I reached my full retirement age (FRA) last year. I'm still working full time. Is there a penalty for starting to collect Social Security while working? I want to collect my maximum benefit without penalty.
Since you've reached your FRA, you can collect Social Security while you work without a penalty. But it still might make financial sense to postpone your benefit.
First, the rules:
When people work and collect Social Security before reaching FRA, their benefit is reduced if their earned income exceeds an annual limit. (If you're under FRA for all of 2021, you forfeit $1 of benefit for every $2 you earn above $18,960. If you reach FRA in 2021, you forfeit $1 for every $3 earned above $50,520 until your birthday month.)
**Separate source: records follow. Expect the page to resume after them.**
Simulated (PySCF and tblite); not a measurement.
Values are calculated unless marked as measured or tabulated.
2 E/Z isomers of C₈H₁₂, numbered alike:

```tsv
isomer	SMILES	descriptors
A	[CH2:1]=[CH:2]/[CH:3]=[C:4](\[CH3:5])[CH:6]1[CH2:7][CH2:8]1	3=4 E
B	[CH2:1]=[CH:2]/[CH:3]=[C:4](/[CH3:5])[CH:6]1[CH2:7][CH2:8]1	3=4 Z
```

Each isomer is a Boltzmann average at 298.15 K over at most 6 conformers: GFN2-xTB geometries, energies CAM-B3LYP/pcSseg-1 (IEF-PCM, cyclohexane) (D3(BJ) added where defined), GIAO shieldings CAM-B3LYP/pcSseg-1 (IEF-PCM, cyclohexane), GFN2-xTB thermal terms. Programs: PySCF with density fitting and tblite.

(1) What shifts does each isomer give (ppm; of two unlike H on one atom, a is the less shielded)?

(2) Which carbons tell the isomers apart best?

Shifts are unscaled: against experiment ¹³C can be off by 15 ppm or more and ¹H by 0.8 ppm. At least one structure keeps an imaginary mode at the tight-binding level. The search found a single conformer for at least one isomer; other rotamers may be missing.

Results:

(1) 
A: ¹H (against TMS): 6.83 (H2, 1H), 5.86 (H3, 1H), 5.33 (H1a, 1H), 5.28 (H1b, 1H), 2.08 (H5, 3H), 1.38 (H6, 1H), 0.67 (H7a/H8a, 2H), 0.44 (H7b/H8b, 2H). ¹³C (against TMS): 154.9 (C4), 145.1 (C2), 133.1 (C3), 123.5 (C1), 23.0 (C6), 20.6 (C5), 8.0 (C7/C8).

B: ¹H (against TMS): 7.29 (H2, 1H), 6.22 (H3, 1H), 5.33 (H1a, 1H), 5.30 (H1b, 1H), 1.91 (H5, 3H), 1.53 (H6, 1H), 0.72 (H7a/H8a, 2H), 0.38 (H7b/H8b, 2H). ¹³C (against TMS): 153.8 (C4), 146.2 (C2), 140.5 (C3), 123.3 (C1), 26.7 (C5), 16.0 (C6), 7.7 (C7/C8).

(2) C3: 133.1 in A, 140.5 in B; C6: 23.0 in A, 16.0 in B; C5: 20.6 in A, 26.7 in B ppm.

Once you reach FRA, there’s no benefit reduction no matter how much you earn. But your tax bill may go up. Here’s why:
If you're married filing jointly, up to 50% of your benefit might be taxed if your "provisional income" — half your Social Security benefits plus all your other income (including tax-exempt income) — is between $32,000 and $34,000. If your provisional income exceeds $44,000, up to 85% of your benefit might be taxed. Single taxpayers may owe taxes on up to 50% of their benefit if their provisional income is between $25,000 and $34,000; if it's over $34,000, up to 85% of their benefit may be taxed.
Talk to your tax accountant. If you don't actually need Social Security, you may want to delay it until you're no longer working. There’s a bonus for that delay, too. Your benefit amount grows for up to four years when you postpone collecting it after reaching FRA.
The bottom line
Collecting a Social Security benefit while you work involves potential trade-offs.